The opinion quotes Judge Dillon (inter alia) as follows:
“Taxation implies, as we have seen, an imposition for a public use; and it also implies that the imposition shall be upon some system of apportionment, so as to secure uniformity among those who are, or ought to be, subject to the particular tax or assessment. * * * But where the imposition is properly a tax, and no specific or express constitutional limitation exists, the power of the Legislature is supreme and without any theoretical bounds. ‘If the right to impose a tax exists,’ says the. Supreme Court of the United States, ‘it is a right which, in its nature, acknowledges no limit’; and the reason is that the needs of the public or of the government, ordinarily, have no bounds set to them.” Dillon, Mun. Corp. (4th Ed.) vol. 2, p. 896, § 737.
We may say here, as was said (quoting in part) in the case thus cited:
“In the instant case, there is no question, either of ‘mere legislative authority,’ or of private interest involved, for the grant of authority comes direct from the Constitution,”
The work to which the taxes are to be devoted is a public work; and, whether they would fall equally upon all persons and property affected, in proportion to the benefit received, was a matter with reference to which the power of those who adopted the Constitutional amendment of 1906 (that is to say, the sovereign people of the state) was supreme. Again, it has several times been held by this court that the creation of a drainage district and the distribution of the burden of taxation for its drainage involves the exercise of legislative power, and that a court will not undertake to substitute its judgment for that of the political body by which the power has been exercised, merely because of a difference of opinion as to the policy or expediency of its action, or because all persons affected do not receive the same measure of benefit.

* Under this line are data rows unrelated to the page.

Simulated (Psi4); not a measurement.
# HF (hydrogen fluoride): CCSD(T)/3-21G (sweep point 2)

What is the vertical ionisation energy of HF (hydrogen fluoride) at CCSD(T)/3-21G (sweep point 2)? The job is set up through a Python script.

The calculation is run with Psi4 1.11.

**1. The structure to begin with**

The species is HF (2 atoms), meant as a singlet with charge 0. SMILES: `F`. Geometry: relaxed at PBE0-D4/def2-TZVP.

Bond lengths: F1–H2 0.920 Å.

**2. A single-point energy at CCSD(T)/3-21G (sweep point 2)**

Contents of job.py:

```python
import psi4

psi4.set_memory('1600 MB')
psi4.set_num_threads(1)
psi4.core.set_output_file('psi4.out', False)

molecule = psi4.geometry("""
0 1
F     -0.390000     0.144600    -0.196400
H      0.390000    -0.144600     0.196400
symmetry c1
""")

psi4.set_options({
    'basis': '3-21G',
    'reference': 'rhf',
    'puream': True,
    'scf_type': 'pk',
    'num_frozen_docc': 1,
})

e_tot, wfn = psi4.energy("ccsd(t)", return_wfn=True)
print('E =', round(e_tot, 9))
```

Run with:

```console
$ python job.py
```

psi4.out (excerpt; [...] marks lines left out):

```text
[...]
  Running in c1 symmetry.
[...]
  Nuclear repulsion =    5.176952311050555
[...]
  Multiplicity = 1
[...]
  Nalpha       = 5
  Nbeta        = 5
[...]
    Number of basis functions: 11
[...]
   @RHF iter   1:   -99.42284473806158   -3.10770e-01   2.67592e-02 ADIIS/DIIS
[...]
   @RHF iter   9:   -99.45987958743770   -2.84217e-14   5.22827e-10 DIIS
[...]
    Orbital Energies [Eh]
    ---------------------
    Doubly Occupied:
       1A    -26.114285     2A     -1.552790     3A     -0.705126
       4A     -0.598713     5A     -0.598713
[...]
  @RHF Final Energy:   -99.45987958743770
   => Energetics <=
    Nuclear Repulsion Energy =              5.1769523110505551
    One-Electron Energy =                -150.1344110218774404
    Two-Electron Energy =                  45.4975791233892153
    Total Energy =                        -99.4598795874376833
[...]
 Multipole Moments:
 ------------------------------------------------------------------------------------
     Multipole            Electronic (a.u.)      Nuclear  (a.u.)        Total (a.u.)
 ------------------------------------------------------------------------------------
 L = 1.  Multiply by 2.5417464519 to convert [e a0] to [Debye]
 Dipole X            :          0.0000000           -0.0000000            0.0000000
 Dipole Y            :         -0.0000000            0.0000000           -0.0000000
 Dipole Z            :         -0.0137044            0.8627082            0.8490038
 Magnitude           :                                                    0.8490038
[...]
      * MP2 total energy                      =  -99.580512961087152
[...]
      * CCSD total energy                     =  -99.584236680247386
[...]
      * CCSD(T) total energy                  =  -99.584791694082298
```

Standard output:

*927 “Judicial judgment,” said the court, in one case, “is not to be substituted, lightly, for legislative judgment. The benefits contemplated need not be direct nor immediate.” De Gravelle v. Iberia and St. Mary Drainage District, 104 La. 703, 29 South. 302; Bernard v. Portage Drainage District, 130 La. 640, 58 South. 493; Myles Salt Co. v. Board of Commissioners, 134 La. 903, 64 South. 825; George et al. v. Sheriff, 45 La. Ann. 1232, 14 South. 137; Hill et al. v. Sheriff, 46 La. Ann. 1566, 16 South. 475; Cooley on Taxation, pp. 428, 429.
Still another recognized rule of law which is to he taken into consideration is that the state, through its Legislature, and, a fortiori, through the people, acting directly in their sovereign capacity, may compel its political subdivisions to pay debts legitimately contracted, and, for that purpose, to levy taxes 'upon the property within their respective jurisdictions. Forman v. Sewerage & Water Board, 135 La. 1037, 66 South. 351, L. R. A. 1915D, 927 (quoting McQuillin on Municipal Corporations, vol. 1, p. 536, § 237). And, since the bond issues of $60,000 and $165,000 were made, the people of the state have, by constitutional amendments, twice, in effect, affirmed their validity, and, once, in specific terms, declared that a tax for the payment of such bonds shall be levied. Thus, the amendment proposed by Joint Resolution 132, of 1912, and adopted in November of that year, provides that:
“When bonds of any subdivisions have been heretofore issued for any of the purposes specified in paragraph 1 of this article” (which includes drainage), “and issue has been authorized by the vote of a majority in number and amount of the property tax payers qualified to vole under the Constitution and laws of this state who voted upon the proposition to issue such bonds at an election held for that purpose, and where such bonds have been issued and sold by such subdivision for not less than the par value thereof, the said bonds * * * are hereby validated, ratified and confirmed; provided, that such bonds did not, at the time of their issue, exceed ten per centum of the assessed valuation of the property in such subdivision; and such bonds, hereby ratified, approved and confirmed, shall be deemed to be the valid and incontestable obligations of such subdivision, and a tax for the payment of the principal and interest thereof and to create a sinking fund for their redemption shall be levied and collected in the manner and within the limits prescribed by said paragraph 1 of this article. This entire article is to be considered a full grant of power to the subdivisions of the state, as set forth herein.”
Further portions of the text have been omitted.